Monday, March 26, 2012

Egg no. 1 for 2012

I took down the nest box last night, March 25, not long after Mme. Owl exited for the evening. (Incubation of the eggs generally waits until the second or even third egg is laid, so Mme. Owl still has her nights free, provided they don’t become dangerously cold.) Debris deposited in the nest box by starlings was blocking the side vent (visible in the lower right hand corner of the far wall, a position that should maximize its utility for ventilation, but can lead to it being buried, which cancels-out its utility). So, I removed the obstructing materials, cleaned the camera compartment windows, adjusted the lighting to be more consistent across the whole interior, and took the opportunity to photograph egg no. 1.

Egg no. 1 cradled in a rubber ring, and bracketed by a 90° measuring device ruled in inches.

Looks like a good screech owl egg to me. (BTW, the 90° measuring device—can’t remember the tool’s name—is not bent or warped; photographing hand-held I just couldn’t make the focal plane of the camera precisely parallel to the surface on which the egg and measuring device were resting, so the geometry is distorted.)

To more precisely quantify the state of eggs in the future, I’ve ordered a micrometer and a small, high-sensitivity scale. Disturbing the nest on a regular basis is not part of my plans, but, when it’s necessary for some compelling reason, I’ll obtain all the measurements of eggs or owlets that I can. (BTW, micrometers and sensitive scales used to be expensive items; not so anymore.)
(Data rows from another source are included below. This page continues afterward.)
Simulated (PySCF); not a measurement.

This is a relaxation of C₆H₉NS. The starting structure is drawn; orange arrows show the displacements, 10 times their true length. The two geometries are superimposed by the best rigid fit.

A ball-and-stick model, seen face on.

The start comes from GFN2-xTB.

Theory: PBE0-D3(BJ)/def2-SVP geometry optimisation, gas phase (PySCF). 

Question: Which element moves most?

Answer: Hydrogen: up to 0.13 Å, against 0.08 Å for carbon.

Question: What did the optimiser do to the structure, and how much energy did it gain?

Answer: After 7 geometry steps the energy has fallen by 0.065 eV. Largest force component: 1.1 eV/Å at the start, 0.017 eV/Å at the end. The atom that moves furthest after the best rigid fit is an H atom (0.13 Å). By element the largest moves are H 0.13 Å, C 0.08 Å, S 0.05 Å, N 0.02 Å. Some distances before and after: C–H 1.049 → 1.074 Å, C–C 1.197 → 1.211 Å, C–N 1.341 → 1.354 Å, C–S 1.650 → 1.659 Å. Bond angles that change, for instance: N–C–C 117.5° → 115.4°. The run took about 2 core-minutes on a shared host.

The only worrisome part of last night’s process was that when Mme. Owl returned to the nest around 5 AM (?) this morning, the first thing she did was kick and push the bedding material around to recreate a depression for the current egg and those to come. In doing so, she buried egg no. 1 and couldn’t find it for several hours. So, my female this year either has to work on her common sense, or there’s so little light in the nest box at night that even an owl can’t see clearly. [Additional: It has also been suggested by Sallie the raptor rehabber that owl near-field vision has some shortcomings, and that that may have been a factor.] That said, as someone who can walk the ten feet from my desk to the kitchen and arrive in the kitchen with no clue why I went there, I can’t really criticize Mme. Owl.

Work continues to get the normal web site up. Unfortunately, there’s still some potentially troublesome software development to perform. However, the fact that a lot of people are waiting anxiously for the normal web site’s return is never far from my mind. I’ll get it going as soon as I can; that may turn out to be easy or hard based on the work done so far; there’s still room for rude surprises (or relatively quick and easy success, if you really want to risk being optimistic).


  1. Susan G.10:20 AM CDT

    Chris- your attention to detail is amazing and everyone loves the owls so whatever you put up will be more than entertaining and informative. On another note, did you say your friend Chris was going to make the i-app work? It still shows last year's owl April 15th when you click on view recent photo. thanks

  2. I love the anecdote about how, in her zeal to fix the place up nice, the Missus misplaced her egg. Must've been a metaphor there somewhere, or an allegory, but I forget.

  3. Susan G.,

    The problem that Chris Cooley's iPhone app faces is that it reads and presents the same updated-every-minute images that the traditional web interface does (albeit in a much more convenient format for mobile viewing). So, Chris and his app can't do anything until I get those images flowing again.